Among the voluminous writings left by Woody were some 1,000-plus songs for which he had written lyrics, but no music. In the early 2000's, Nora began inviting some of the leading lights of the modern folk music community to "collaborate" with her father and apply music to some of the lyrics.
After hearing Del McCoury perform at the Newport Folk Festival in 2009, it struck Nora that McCoury's award-winning band was exactly the sort of ensemble that her dad would have had - if, that is, he had ever been able to afford to carry a five-piece band around with him. Nora recognized as well that the bluegrass that McCoury has been a master of for more than 50 years is closely related and a natural fit to the early "hillbilly" music her father had grown up with in Oklahoma, long before labels like "country," "folk" and "bluegrass," let alone "Americana," became common.
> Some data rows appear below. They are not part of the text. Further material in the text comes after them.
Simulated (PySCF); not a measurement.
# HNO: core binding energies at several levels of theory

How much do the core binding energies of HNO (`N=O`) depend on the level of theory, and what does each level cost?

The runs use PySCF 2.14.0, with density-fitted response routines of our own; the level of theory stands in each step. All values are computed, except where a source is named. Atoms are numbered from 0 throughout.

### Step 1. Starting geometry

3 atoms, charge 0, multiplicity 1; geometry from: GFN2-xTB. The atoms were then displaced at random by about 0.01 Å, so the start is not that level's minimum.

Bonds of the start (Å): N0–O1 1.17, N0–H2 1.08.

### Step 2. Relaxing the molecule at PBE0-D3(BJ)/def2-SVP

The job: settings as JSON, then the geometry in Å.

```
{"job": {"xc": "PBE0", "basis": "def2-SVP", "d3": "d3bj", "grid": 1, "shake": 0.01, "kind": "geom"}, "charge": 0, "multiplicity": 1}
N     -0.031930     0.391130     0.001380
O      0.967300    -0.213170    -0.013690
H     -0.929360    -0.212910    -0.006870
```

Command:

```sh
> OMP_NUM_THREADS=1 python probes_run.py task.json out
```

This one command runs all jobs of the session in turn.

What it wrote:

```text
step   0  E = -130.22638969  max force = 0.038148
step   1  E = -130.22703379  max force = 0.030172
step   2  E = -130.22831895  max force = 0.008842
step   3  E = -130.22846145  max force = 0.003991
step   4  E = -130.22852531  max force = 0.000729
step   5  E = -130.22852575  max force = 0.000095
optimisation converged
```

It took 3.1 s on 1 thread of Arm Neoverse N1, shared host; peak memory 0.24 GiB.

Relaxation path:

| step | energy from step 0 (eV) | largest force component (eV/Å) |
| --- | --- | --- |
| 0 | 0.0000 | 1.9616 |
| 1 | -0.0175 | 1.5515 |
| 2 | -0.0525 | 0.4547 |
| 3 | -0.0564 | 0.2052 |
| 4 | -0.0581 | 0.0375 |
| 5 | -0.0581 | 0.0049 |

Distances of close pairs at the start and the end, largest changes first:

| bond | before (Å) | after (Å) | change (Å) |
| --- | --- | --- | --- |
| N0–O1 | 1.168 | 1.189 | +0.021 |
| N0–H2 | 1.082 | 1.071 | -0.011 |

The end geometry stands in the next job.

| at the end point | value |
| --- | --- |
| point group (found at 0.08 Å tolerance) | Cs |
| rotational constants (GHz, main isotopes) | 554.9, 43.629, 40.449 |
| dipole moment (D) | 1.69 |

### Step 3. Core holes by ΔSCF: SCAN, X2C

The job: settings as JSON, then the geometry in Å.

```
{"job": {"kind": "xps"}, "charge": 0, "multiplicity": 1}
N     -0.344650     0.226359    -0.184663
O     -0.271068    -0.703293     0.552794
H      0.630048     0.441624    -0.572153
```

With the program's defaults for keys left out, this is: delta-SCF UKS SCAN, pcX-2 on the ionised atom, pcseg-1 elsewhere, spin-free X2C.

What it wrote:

For his part, McCoury says that during his musical coming of age in the 1950s, he wasn't all that familiar with Guthrie's recordings - but he knew a lot of Woody's songs like "Philadelphia Lawyer" and "This Land Is Your Land." When Nora Guthrie asked him to match his own tunes to some of Woody's words, he jumped at the chance, resulting in a thoroughly captivating and engrossing collection of a dozen songs.
Longtime Guthrie fans will instantly recognize the many moods of Woody's muse: the opening "The New York Trains" is a lighthearted look at country folk visiting the big city; even more lighthearted is "Wimmen's Hats", a good-natured poke at the extravagance of feminine haberdashery; and "The Government Road" celebrates the workers who built the highways, railroads, bridges and dams in the recovery years of the Depression. McCoury's music also does justice nicely to the mournful "Left In This World Alone," as well as to the sentimentality and optimism of "Family Reunion."
Tribute albums and other projects of this type can often be a mixed bag, but this is a success probably beyond what even Nora Guthrie hoped it might be. All 12 cuts are as seamless and united as if Guthrie and McCoury had been sitting at the same table working them out together. Well done.